In the United States of America, each of the  fifty states has a governor elected by its own people. The governor is responsible for the state's administrative processes.

In other countries such as Pakistan a provincial governor is appointed by the central government acting as the ceremonial head of the provinces.

Christopher Columbus was appointed Governor of all the lands in the New World that he discovered. However he was ill-suited to the role, getting upset with the natives when they couldn't find gold and there was accusations of tyranny. By 1500 his governorship of the Indies was in disgrace and Columbus returned to Spain in chains.

In 1522 Hernando Cortés was promoted to Governor and Captain-General of Mexico after the sacking of Tenochtitlan. So ruthless were his methods that four years later he was sacked and he spent the remainder of his life pleading his cause.

Beatriz de la Cueva de Alvarado was a Spanish noblewoman from Úbeda in Andalucia who was declared governor of the Spanish colony of Guatemala on September 9, 1541 She was the first female colonial governor in the New World, but died in a September 11 disaster two days after taking office.

The Virginia General Assembly is the oldest legislature in the Americas, and the state is unique for prohibiting governors from serving consecutive terms.

 When John Winslow was elected governor of Plymouth, Massachusetts in 1673, he became the first native-born colonial governor.

The Bahamas became a British Crown colony in 1718 (a type of colonial administration of the English and later British Empire.) The first governor was a former pirate named Woodes Rogers.
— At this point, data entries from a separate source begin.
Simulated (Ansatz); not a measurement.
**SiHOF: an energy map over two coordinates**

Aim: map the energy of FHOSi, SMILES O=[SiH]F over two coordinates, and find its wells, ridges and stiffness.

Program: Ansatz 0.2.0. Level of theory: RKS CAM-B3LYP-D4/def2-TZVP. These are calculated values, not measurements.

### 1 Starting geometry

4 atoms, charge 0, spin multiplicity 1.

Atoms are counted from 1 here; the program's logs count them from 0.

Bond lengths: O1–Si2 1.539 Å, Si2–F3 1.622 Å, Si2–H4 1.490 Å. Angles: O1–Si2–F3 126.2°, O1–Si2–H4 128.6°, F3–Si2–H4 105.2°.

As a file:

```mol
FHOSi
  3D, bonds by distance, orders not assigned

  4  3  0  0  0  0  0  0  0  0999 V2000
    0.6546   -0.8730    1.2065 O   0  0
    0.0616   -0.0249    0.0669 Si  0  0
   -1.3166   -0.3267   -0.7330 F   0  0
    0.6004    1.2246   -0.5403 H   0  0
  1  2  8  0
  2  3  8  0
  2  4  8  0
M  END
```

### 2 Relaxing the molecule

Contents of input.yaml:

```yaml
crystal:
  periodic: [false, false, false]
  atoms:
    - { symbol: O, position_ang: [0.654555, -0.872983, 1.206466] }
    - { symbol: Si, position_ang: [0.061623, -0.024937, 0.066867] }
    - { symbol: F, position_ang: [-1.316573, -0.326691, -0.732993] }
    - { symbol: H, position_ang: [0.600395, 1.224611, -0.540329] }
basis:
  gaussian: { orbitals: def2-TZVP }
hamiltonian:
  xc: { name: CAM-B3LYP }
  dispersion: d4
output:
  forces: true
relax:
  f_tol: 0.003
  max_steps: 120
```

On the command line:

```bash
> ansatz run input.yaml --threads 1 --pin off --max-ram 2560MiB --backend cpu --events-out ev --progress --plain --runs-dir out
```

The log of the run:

 In 1827, Sam Houston (see below) was elected Governor of Tennessee as a Jacksonian. When he assumed the governorship of Texas in 1859, Houston became the only person to have become the governor of two different US states through direct, popular election.

Stevens T. Mason (October 27, 1811 – January 4, 1843) was an American politician who served as the first Governor of Michigan from 1835 to 1840. Elected at age 23 and taking office at 24, Mason was and remains the youngest state governor in American history.

Stevens T. Mason

In 1871 William Woods Holden became the first governor of a US state to be removed from office due to impeachment.

Mixed race publisher and politician P.B.S. Pinchback became the first person of African descent to become governor of a U.S. state when he served as the 24th Governor of Louisiana for 35 days, from December 9, 1872, to January 13, 1873.

P. B. S. Pinchback. Library of Congress description: "Gov. Pinchback"

Jim Hogg, the governor of Texas from 1891 to 1895, named his only daughter “Ima.”

When Theodore Roosevelt was governor of  New York State, he would run up the steps of Albany’s capitol building every morning for exercise. Allegedly, if reporters wanted an interview, they would have to get to the top of the stairs first.

Lew Wallace (1827-1905), was the Governor of the New Mexico Territory when he wrote the novel Ben Hur.

Nellie Tayloe Ross of Wyoming (see below) was elected the first female governor in the United States on November 4, 1924, when she succeeded her late husband William B. Ross.

When Ella T. Grasso was elected governor of Connecticut in 1974, she became the first woman in the US to win a governorship without succeeding her husband.

Bill Clinton was known as the “Boy Governor” when he won election as governor of Arkansas in 1978 at the age of just 32. He served as governor of Arkansas from 1979 to 1981 and again from 1983 to 1993.

When Douglas Wilder was chosen as governor of Virginia, he became the first African-American to be elected governor of any state. Wilder served as the 66th Governor of Virginia from 1990 to 1994.

Former professional wrestler Jesse "The Body" Ventura was sworn in as governor of Minnesota on January 4, 1999. Ventura left office in 2003, deciding not to run for re-election.